In 2013 Sprint shut down iDEN; closed deals with Softbank, Clearwire and U.S. Cellular; and launched Spark. It's ready, it says, for a "dynamic" 2014.
Sprint, after a very transitional 2013, says the stage is now set for a "dynamic" 2014.
It expanded its Long Term Evolution (LTE) network into 70 additional markets, it announced Dec. 16, including Orlando, Fla., San Diego and St. Louis—bringing its LTE market total to 300.
It has also been launching Sprint Spark, a network capability that uses three spectrum frequencies (800MHz, 1.9GHz and 2.5GHz) to deliver super-fast speeds.
When Sprint launched Spark in its first five cities Oct. 30, it offered the example of downloading a 60-minute podcast, which it said customers could do in 10 minutes over 3G, 52 seconds over 4G and 7 seconds over Spark.

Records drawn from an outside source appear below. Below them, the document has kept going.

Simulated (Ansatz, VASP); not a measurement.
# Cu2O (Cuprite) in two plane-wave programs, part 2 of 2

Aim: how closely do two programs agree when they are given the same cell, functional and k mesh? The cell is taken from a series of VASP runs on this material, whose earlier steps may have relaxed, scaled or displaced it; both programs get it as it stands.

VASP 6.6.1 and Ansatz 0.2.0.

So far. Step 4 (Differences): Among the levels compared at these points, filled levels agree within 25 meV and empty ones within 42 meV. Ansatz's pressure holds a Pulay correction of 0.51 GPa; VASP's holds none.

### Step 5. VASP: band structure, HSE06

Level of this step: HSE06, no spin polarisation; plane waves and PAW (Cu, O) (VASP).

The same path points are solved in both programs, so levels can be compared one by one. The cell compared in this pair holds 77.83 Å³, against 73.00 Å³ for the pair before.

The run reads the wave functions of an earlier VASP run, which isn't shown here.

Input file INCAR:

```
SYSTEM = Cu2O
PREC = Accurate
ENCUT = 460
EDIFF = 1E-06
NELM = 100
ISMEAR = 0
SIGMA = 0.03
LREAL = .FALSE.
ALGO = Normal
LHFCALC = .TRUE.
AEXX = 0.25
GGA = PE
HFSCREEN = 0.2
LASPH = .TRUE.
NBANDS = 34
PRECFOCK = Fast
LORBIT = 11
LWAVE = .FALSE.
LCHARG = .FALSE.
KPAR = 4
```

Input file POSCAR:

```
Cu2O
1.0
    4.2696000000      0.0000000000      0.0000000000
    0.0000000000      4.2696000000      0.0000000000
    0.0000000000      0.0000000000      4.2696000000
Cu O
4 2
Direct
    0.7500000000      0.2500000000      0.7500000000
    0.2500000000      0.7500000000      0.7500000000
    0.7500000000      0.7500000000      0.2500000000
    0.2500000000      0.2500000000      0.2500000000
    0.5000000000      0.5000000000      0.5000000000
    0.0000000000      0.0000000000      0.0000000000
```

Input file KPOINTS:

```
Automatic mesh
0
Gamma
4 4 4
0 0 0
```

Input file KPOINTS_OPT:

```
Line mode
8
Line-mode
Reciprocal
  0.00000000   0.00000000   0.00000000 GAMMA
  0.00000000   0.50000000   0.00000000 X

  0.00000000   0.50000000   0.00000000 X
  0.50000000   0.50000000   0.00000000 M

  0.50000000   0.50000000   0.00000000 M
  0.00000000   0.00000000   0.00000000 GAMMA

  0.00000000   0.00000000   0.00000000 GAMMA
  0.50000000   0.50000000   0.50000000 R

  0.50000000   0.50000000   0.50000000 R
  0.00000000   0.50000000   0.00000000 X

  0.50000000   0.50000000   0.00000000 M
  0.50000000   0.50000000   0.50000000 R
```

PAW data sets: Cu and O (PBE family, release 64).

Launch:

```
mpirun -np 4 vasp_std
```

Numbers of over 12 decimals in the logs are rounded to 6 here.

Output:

Sprint plans to extend Spark to 100 cities over the next three years. Currently, only a few phones, with tri-band functionality, can take advantage of Spark (the iPhone is not among them). The technology is expected to also improve call quality, as Sprint also rolls out HD Voice.
"In the growing number of markets where the upgrades are nearly complete, our customers are noticing," Bob Azzi, Sprint chief network officer, said in a statement.
"Re-engineering our entire network has been a big undertaking, but now it's delivering tangible benefits to our customers," he said. "With the announcement of Sprint Spark, the increasing availability of 4G LTE and the improvements we have made to our voice network, we're full speed ahead for 2014."
Sprint says all the construction dust it kicked up in 2013 was in the service of a full-speed-ahead 2014.
This past year Sprint sold a 78 percent stake in its business
to Japanese carrier Softbank for $21.6 billion, a sum that enabled it to more aggressively expand its LTE network and move ahead with other initiatives.
It also acquired the approximately 50 percent share of 4G partner Clearwire it didn't already own, giving it the contiguous 2.5GHz spectrum it needed to launch Sprint Spark. It also acquired spectrum from U.S. Cellular, significantly increasing its capacity in the Midwest, particularly Chicago.
Lastly, though hardly least, it shut down its Nextel iDEN network—"ripped out" was a phrase it used over and over, suggesting the literal construction effort that was under way—and had to work aggressively to transition its iDEN customers to its LTE network, though many were lost to competitors.
Sprint CEO Dan Hesse said during an Oct. 30 third-quarter 2013 earnings call that he's been describing the point Sprint's at in its transition as "building the last little pig's brick house."
He added, "We're finally turning a corner on this massive project and seeing light at the end of the tunnel."
With its brick house in place, Sprint's next initiative may be a merger. The Wall Street Journal
reported Dec. 13 that Sprint is considering trying to buy T-Mobile
, in a deal that could be valued at more than $20 billion. According to the report, Sprint is studying the regulatory concerns and may make a bid in the first half of 2014.